With “Eight,” Tarantino once more indulges his primal filmmaking tics without a filter. That turns a brilliant opening sequence into a slog. That pattern repeats over the three-hour running time, one featuring an overture, intermission and 70 mm projection in select theaters.

Kurt Russell plays a bounty hunter dubbed The Hangman who takes pity on a freezing peer (Samuel L. Jackson) and a man (“Justified’s” Walton Goggins) who says he’s a sheriff.

They share a stagecoach one freezing afternoon en route to Red Rock. That’s where The Hangman will trade in his ornery cargo. She’s a foul-mouthed fugitive named Daisy Domergue (Jennifer Jason Leigh), and she’ll fetch a pretty penny.

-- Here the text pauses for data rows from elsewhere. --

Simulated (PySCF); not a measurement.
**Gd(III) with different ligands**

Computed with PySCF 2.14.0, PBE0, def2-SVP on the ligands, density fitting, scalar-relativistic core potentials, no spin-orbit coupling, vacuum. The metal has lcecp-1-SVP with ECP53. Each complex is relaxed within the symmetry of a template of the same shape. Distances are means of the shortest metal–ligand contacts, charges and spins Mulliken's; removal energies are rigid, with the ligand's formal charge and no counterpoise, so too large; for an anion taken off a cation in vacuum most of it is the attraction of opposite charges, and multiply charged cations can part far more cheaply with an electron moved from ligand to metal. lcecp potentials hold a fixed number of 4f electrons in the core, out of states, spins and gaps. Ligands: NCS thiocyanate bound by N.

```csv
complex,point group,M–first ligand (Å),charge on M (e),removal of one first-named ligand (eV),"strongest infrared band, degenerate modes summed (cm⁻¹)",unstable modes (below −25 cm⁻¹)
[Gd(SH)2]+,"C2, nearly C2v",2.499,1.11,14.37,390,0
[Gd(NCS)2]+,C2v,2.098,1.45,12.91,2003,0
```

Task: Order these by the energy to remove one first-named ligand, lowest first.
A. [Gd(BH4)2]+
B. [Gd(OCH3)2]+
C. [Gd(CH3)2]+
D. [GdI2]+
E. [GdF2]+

They finally arrive at Minnie’s Haberdashery, a place to warm their bones while the storm rages on. But they aren’t alone. They meet a quartet of strangers who may not be exactly who they claim.

ALSO CHECK OUT: Tarantino’s ‘Hateful Eight’ to Shoot in Telluride, Colorado

Tarantino’s “Inglourious Basterds” served as a Jewish revenge fantasy, giving the tale purpose and energy. He used a similar theme with “Django Unchained,” granting the ghosts of black slaves vengeance against their oppressors.

kurt-russell-hateful-eight-moustache“The Hateful Eight” essentially replaces that “Django” vibe with Jackson’s character, a former Union soldier turned bounty hunter. The actor too often sounds like his 2015 self, regaling his companions with how he degraded a racist in the most humiliating way possible.

The film is set roughly a decade after the Civil War, and the notion that racial tensions remain red hot makes sense. Yet it consumes so much screen time the bigger story suffers.

And then there’s the “N-word,” Tarantino’s preferred obscenity. Did it come up so often during this era?

Having Daisy greet Jackson’s character with a “howdy, N-word!” is the perfect way to establish the era and its ignorance. That’s never enough here, though.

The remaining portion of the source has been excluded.